Bahrain Center for Human Rights’ (BCHR) Vice President Sayed Yousuf Almuhufdah stated, “The falsified numbers the Ombudsman reports only support ADHRB’s accusations of disingenuous investigation and lack of moral integrity as a body of human rights maintenance.”
The following March, ADHRB received reports that persons who had submitted complaints to the Ombudsman had been subjected to retaliatory acts of torture from Ministry of the Interior employees, implying an abuse-perpetuating link between the Ombudsman and the MOI. With these reports in mind, ADHRB permanently halted its Ombudsman reporting program.
“That security forces employed by the Ministry of Interior would specifically tell an inmate that they were beating him because of a complaint he submitted to the Ombudsman demonstrates that the monitoring body is either incompetent or actively cooperating with human rights abusers,” said Husain Abdulla, Executive Director of ADHRB. “In either case, we could not in good conscience continue to supply information or complaints to the Ombudsman, and were forced to close the program.”
The Ombudsman’s Second Annual Report also touted the successes his office achieved at the highly controversial Jau Prison. However, research by ADHRB found conditions in the prison to be unlivable. Overcrowding has tripled the number of people sleeping in one room, leaving some to sleep in corridors, while accounts of abuse abound. In March 2015, these conditions resulted in a prison riot that the government suppressed with excessive force. In the three months since, ADHRB, BIRD, and BCHR have received overwhelming evidence that government security forces engage in acts of torture and other forms of abuse inside the prison.
“The proof that we have of ill treatment of prisoners at Jau stands as a testament to the failures of the Office of the Ombudsman. Their basic rights to bodily security and proper living conditions have been severely violated with little to no redress from the organization to which they’ve turned for help,” stated Sayed Ahmed Alwadaei, Director of Advocacy at BIRD.

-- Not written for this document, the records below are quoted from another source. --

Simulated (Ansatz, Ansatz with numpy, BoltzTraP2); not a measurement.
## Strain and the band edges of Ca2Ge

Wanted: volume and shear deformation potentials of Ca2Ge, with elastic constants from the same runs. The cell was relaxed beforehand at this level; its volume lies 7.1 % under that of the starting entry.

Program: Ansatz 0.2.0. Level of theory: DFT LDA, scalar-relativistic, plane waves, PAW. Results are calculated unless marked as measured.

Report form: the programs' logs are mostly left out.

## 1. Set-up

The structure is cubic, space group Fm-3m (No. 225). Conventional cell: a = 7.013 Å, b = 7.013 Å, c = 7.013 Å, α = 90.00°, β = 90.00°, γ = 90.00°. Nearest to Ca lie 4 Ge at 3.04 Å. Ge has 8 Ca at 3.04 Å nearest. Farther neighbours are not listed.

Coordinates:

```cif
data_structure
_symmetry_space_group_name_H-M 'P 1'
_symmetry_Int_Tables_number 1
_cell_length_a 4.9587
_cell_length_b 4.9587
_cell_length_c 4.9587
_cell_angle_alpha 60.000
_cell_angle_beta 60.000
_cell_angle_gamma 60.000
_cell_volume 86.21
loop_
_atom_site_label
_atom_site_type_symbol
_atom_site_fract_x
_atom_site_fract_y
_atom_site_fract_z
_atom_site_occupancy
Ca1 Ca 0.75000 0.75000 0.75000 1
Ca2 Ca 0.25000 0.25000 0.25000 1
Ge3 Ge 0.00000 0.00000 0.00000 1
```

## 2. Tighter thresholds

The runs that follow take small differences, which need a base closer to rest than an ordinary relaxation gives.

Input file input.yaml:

In light of the inadequacies of the Office of the Ombudsman, ECDHR calls on the Ombudsman to proactively thoroughly remodel its investigations with an eye towards proper compensation for victims and accountability for those found guilty. Absent significant change in both the structure and practices of the organization, we believe that the Ombudsman can only continue to function as yet another complicit and ultimately ineffectual arm of government abuse.